David Packouz (Teller) is a male masseuse for the rich who is trying to get enough money together before wife Iz (Ana de Armas) gives birth. When he sinks all their savings into a stock pile of luxury cotton sheets and fails to sell these to Miami’s old-people’s homes, his unlikely ‘saviour’, unscrupulous old school chum Efraim Diveroli (Hill) appears on the scene with a proposition that could make him rich quick.

David can join the small-time arms trade and become a ‘War Dog’ like Efraim, looking for the crumbs – small arms contracts touted online by the US Government – and bid on them. As the money starts flowing in, the mother of all arms deals comes up – a 300 million dollar contract to arm the Military to the teeth in Afghanistan. That’s when the problems begin and the whole operation unravels, as the War Dogs must rely on elusive, Grade-A War Dog, Henry Girard (Bradley Cooper) to get a shipment out of Albania.

As the story goes, this is Hill as Efraim’s big moment, his very own The Wolf on Wall Street’s Jordan Belfort, completely absorbing with his maniacal, high-pitched laugh that both delights and disturbs. Hill ought to be commended for making the film bigger than it actually deserves to be. We never like his character and are waiting for him to do the dirty – well, we get told he will throughout. However, we do relate to the lure of his naked ambition. In fact, his character is far more intriguing than Teller’s, even though we are forced to believe the latter; David is our constant narrator and seems to get into more bother in the plot. Teller does as great a job with what he’s got to work with.

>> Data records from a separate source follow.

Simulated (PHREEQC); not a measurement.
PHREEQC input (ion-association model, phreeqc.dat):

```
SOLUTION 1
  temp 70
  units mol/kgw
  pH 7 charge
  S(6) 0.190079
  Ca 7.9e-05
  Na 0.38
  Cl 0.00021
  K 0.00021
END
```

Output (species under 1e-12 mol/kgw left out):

The film does miss a trick in being blacker than it is, merely dabbling in the dark side but swiftly returning to safety when the central rocky bromance waivers. We are meant to care about this relationship, even though we don’t quite buy it. Even Cooper’s shady middle-man arms dealer is just not threatening enough to give the film more of a sadistic edge it needs. Ironic, as at the start, David has a gun pointed to his head, setting up the high stakes of the dangerous war game they are in. We never get a real sense of that, which is a shame.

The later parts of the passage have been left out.